Three year anniversary.

This is the three year anniversary for me and my current apartment.  It’s the longest I’ve lived in the same place as an adult.

Part of me wonders if I should be disappointed that my old wanderlust was replaced by moving and shaking of a career variety instead of a new-city-new-neighborhood variety.

But everytime I ask that question I say no.  I like who I am and where I am and I feel like what I’m doing is worthwhile.

Everytime I help researchers find what they need, whether they are 10 or 65, I know I’m in the right place.

Yesterday I helped middle school aged kids locate online resources for their National History Day projects.  One student was researching a mid-20th century TV program’s impact.  She was incredibly articulate about her subject, though her mother said multiple times that they picked a “light” topic this year; as if there was some unspoken need to excuse the choice of a pop culture topic.

She didn’t need to excuse her students’ project, especially to me.  Everything is important.  Everything has meaning and value.  It’s all connected in the domino run that is life.

When I first moved to Los Angeles I went to AAA and asked them for all their Los Angeles maps.  I cut them up so the maps fit against one another where one ended and the other began.  I wanted to master the roads and freeways – as a child of the suburbs I was programmed early on to view places through windshield glass.

I don’t have any LA maps on the wall anymore.  There’s still uncharted territory in my mental map of the city, but this is home.

I’ve found my corner.  I feel a mix of delight and disgust that I’ve settled into my routine and that I like it.  I am right where I am suppose to be – at least in this very moment.

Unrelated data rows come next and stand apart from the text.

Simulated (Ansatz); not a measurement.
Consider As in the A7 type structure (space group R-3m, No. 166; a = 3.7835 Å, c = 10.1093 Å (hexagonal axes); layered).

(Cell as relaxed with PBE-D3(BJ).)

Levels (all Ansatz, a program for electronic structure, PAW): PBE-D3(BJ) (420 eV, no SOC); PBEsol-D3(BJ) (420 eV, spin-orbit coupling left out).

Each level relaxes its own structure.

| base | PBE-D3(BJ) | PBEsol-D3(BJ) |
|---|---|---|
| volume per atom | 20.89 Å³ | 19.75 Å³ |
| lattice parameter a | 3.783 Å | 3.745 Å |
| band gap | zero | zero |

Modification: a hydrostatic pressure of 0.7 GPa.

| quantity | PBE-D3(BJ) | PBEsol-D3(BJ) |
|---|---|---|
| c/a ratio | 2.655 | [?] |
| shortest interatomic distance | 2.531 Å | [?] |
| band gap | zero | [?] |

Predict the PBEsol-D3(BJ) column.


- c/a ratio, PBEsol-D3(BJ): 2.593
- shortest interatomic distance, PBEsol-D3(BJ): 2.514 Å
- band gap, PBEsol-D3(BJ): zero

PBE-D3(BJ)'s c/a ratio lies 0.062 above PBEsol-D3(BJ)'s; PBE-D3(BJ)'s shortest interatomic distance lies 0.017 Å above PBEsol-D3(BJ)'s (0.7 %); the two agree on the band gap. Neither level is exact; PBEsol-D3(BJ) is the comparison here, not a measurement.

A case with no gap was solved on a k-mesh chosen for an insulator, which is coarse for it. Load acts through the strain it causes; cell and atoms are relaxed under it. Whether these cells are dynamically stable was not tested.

The sublet room I lived in when I first moved to Los Angeles.  Full of someone else's furniture and not very well decorated, but what was important made it on the wall.

The sublet room I lived in when I first moved to Los Angeles as a 21 year old. A tiny box of a room right off the living room.  It was full of someone else’s furniture and not very well decorated, but what was important made it on the wall.